The data also suggests that many more than 10,000 shoppers can be accommodated (perhaps as many as 50,000 shoppers with CPU utilization approaching 50%). The study stops at 10,000 shoppers, however, since not enough machines were available to generate a larger load (we tested five client machines, each generating 2,000 shopper sessions).

Current benchmarks (Microsoft's 100 million hits per day scalability demo site) result in 1,200 hits per second using a 1-CPU Pentium Pro server without reaching capacity. Current Pentium II Xeon Class multiprocessor servers will likely attain 4,000 hits per second quite easily.

Checkout Partitioning

Our objective was to measure the maximum number of checkout transactions. We did this with a script used during the TCA measurement process, which we modified by inserting a sleep time so that it performed a checkout once every minute. Increasing the number of users increases the load level. For example, ten users generate ten checkout transactions every minute.

The following table shows Checkout Partitioning Data.

Shoppers

CPU Util.

Context Switches per second

Avg. Operation Latency

ASP Req. per sec.

ASP Req. Queued

# of CPUs

CPU Cap. (Mcycles)

Cost (Mcycles)

100

29.759%

4176.904

414.139

3.294

0.000

2

400

238.072

120

44.047%

7060.038

451.977

3.967

0.000

2

400

352.376

150

54.970%

15668.520

945.319

4.914

0.156

2

400

439.760

200

95.732%

44520.559

25882.737

4.979

84.111

2

400

765.856

The data shows that the maximum capacity is 150 shoppers. The latency and ASP Requests Queued at a load level of 200 shoppers are not realistically acceptable. This translates to a measured checkout capacity of 150 checkouts per minute (the verification script executes a checkout transaction per minute per user).
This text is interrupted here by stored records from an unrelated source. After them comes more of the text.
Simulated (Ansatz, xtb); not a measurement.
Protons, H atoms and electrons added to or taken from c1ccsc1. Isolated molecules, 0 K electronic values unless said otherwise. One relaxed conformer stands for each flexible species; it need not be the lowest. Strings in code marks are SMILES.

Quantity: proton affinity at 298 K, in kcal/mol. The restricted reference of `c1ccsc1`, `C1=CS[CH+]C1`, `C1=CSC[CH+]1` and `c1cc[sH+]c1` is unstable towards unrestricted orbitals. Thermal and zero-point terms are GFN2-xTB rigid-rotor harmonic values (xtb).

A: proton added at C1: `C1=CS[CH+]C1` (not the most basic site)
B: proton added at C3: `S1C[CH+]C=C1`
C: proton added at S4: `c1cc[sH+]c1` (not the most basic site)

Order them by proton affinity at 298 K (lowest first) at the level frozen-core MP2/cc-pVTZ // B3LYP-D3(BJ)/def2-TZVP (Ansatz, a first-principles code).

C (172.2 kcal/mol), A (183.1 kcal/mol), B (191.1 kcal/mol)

Taking the customer site user profile analysis of 0.01 checkout transactions per user per minute, the data shows that the site can absorb 150 / 0.01 = 15,000 concurrent shoppers for the user profile every 10 minutes, per server.

Conclusion

The customer's requirement for $1.7 billion in annual revenue is supported very easily with existing site capacity. Assuming an average checkout of $250, this translates to approximately 18,669 orders/day.

The existing site, as measured by the TCA process, has a capacity of 300 concurrent shoppers/server or live capacity of 1,200 concurrent shoppers for the site every 11 minutes, with a 40:1 browse-to-buy ratio, transaction rate of 0.1 checkouts/shopper/11 minutes, and an average checkout amount of $250. This means that the existing site should be able to support annual revenues of $1.9 billion.

The existing site supports revenues of $1.7 billion annually with 1,075 concurrent shoppers, well below the site's maximum capacity of 1,200 concurrent shoppers. Note that the customer specified a requirement that is 37 times the existing volume of transactions (well beyond ten times the current volume).

The study shows that the site definitively performs and scales extremely well above and beyond customer requirements.

A site supporting 100,000 concurrent shoppers is theoretically possible with as few as 88 front-end Web servers.

This study validates the concept of scaling a site architecturally.

Shopper operations with similar workload characteristics (cost) can be grouped together. Their respective ASP pages are then processed from their allocated group servers.

Calculations based on TCA measurements show that it is theoretically possible to support 100,000 concurrent shoppers every 11 minutes, a 40:1 browse-to-buy ratio, 0.1 checkouts/user/11 minutes, with targeted optimizations, with at least 88 servers, as follows:

  • Home page: Home page operations would consume 44.23 servers. Although it has a low CPU cost of 53.77 Mcycles, the Home page has a high traffic rate, thereby requiring higher capacity. Since cost is already so low, a way to dramatically reduce server count is to pre-render this page in static HTML and use ISAPI.DLL to provide dynamic content (shopping cart subtotal via stored procedure and Ad Server tags). The required server count would then theoretically drop from 44.23 to 0.38. However, to ensure availability, it's best to use at least two servers or aggregate this operation with others. 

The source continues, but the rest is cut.